Coming out stories: they’re old hat, says Queer Screen director Lex Lindsay. “We aren’t focusing on coming out and the struggles of being gay anymore, but rather more rounded stories that happen to include gay characters in pivotal roles and this is where we believe mainstream cinema is going.”
This year's Mardi Gras Film Festival opens with the Australian premiere of Dirty Girl. It’s a quirky movie about two outcasts in high school; the teenage “dirty” girl and the young fat gay boy that everyone ignores. Another featured film is the documentary called Hollywood to Dollywood, about two twin brothers who adore Dolly Parton and follow her around America in their RV, Jolene.
American actor Jesse Archer, who has appeared in a number of very popular queer films over the past ten years, will present his film Going Down in La-La Land. There are special forums on lesbian science fiction and homophobia in the film industry.

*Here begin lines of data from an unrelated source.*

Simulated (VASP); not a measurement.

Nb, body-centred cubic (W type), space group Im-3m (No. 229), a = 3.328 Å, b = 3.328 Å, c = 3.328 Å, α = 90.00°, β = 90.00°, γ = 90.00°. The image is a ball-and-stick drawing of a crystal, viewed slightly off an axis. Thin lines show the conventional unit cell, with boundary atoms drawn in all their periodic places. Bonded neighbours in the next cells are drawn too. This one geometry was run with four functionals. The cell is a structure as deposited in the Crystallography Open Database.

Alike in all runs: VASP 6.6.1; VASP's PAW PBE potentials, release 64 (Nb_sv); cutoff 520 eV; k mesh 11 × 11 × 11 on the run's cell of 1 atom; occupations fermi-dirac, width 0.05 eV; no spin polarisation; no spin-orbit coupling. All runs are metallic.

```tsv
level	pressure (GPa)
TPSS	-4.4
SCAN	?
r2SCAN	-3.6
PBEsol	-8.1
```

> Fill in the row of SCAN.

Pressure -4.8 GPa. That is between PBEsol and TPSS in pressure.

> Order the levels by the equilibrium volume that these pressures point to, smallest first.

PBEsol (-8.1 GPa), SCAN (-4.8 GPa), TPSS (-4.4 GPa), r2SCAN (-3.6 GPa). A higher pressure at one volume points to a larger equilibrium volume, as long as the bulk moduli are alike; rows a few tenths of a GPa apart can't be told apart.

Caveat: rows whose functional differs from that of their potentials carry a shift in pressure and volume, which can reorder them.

To close the festival, German film Romeos is the story of a young transgender person who is in the process of transitioning into a man. It follows his process and how he finds himself being attracted to a closeted gay man. “It is completely hope filled and just ends the festival on this really kind of gorgeous sense that ‘this is the future’,” says Lindsay. “We’ve stopped caring about who is who and who does what, and started to experience loving relationships openly.”